Unfair? A talent breeding ground? Both?

Washington Redskins Training Camp Photo by Win McNamee/Getty Images

There are two main paths to becoming an NFL coach (meaning assistant coach, for most of them).

The first is to be a player, perhaps of marginal talent, perhaps on the higher end of the talent scale, who stays in the game through mastering technique and strategy, studying film, and hustling. When your career ends, you impress a coach enough for them to bring you on as an offensive or defensive quality assistant, and work your way up. (e.g. 49ers linebacker coach DeMeco Ryan, or perhaps, later, Richard Sherman.)

The easier path is to have a dad (or maybe a brother) who’s a coach. A large number of NFL coaches were born into it; Jim and John Harbaugh, Rob and Rex Ryan, Chris and Lane Kiffin, Bobby Petrino, Wade Phillips, Mike Shula (his brother Dave coaches in college ball).

Bill Belichick’s dad Stephen was a longtime assistant college coach, and the Patriots’ coach has hired both of his sons as assistants in New England.

Most recently, the Carolina Panthers hired Norv Turner to serve as their offensive coordinator. His staff now includes his son (QBs coach), his brother (offensive consultant), and his nephew (assistant QBs coach).

It’s understandable that a coach might want his son to have the opportunity to follow in the family business; football certainly isn’t the only industry where that happens. You can argue that coaches’ sons grow up learning football, and know and hang out with players from a young age, and those are sort of qualifications. It certainly doesn’t hurt to have a close connection to an experience NFL coach who can give you advice at any time.

But it’s hard to ignore how much this practice creates a closed circle that excludes both minorities and original thinkers from the coaching ranks. Football is notorious for strategic conservatism, and there’s no doubt that second and third generation coaches are a major reason for that.

While some legacy coaches have been very successful, others are problematic (Lane Kiffen) or have long careers despite being mediocre at best (Rex and Rob Ryan). On the other hand, the most relentlessly mediocre coach in recent history (Jeff Fisher) had a painfully long career without any nepotism at all.

Kyle Shanahan followed both paths into coaching, as a wide receiver for two years at Texas whose father Mike was a longtime, successful NFL coach.

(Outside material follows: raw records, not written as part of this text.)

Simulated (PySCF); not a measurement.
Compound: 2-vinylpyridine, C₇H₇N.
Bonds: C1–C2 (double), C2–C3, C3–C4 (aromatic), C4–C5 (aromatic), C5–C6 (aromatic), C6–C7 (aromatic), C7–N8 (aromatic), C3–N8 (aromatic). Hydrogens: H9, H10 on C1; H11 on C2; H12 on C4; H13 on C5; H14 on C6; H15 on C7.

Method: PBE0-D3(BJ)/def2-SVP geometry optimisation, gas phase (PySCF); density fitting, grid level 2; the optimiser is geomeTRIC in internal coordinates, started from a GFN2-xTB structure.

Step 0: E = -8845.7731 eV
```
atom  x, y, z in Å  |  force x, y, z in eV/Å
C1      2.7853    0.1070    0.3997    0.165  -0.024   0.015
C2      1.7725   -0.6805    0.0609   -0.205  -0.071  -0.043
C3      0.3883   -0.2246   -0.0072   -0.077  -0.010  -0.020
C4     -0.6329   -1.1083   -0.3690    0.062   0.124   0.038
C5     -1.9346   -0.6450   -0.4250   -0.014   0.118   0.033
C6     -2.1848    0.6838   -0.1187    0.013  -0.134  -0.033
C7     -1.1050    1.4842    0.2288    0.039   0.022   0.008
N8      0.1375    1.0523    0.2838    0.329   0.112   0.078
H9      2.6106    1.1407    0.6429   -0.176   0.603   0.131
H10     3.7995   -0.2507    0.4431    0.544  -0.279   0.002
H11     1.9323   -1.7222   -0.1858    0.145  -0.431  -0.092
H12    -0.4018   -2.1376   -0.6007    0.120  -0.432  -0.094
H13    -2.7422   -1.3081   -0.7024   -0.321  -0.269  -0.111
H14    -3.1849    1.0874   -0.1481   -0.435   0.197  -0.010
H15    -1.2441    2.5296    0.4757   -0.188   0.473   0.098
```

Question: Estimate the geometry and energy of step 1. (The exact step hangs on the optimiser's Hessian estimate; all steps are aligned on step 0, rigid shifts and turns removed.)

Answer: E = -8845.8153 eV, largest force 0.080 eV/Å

To his credit, the 49ers coach worked his way up as methodically as any grinder; he coached for one year in college and six in the NFL before he went to Washington to work for his father. (His four years at Houston, though, were working for his father’s former offensive coordinator Gary Kubiak.)

Clearly Shanahan earned his head coaching job honestly, leading Atlanta’s offense to the Super Bowl with what many felt was the most innovative offense in the NFL. But if a coach dad is the main path to coaching on Sundays, how will people of color ever get a shot?

Does Kyle Shanahan show that coaching nepotism isn’t that bad? Or is he the talented and hard working exception who shows how weak the others are, by comparison? What do you think?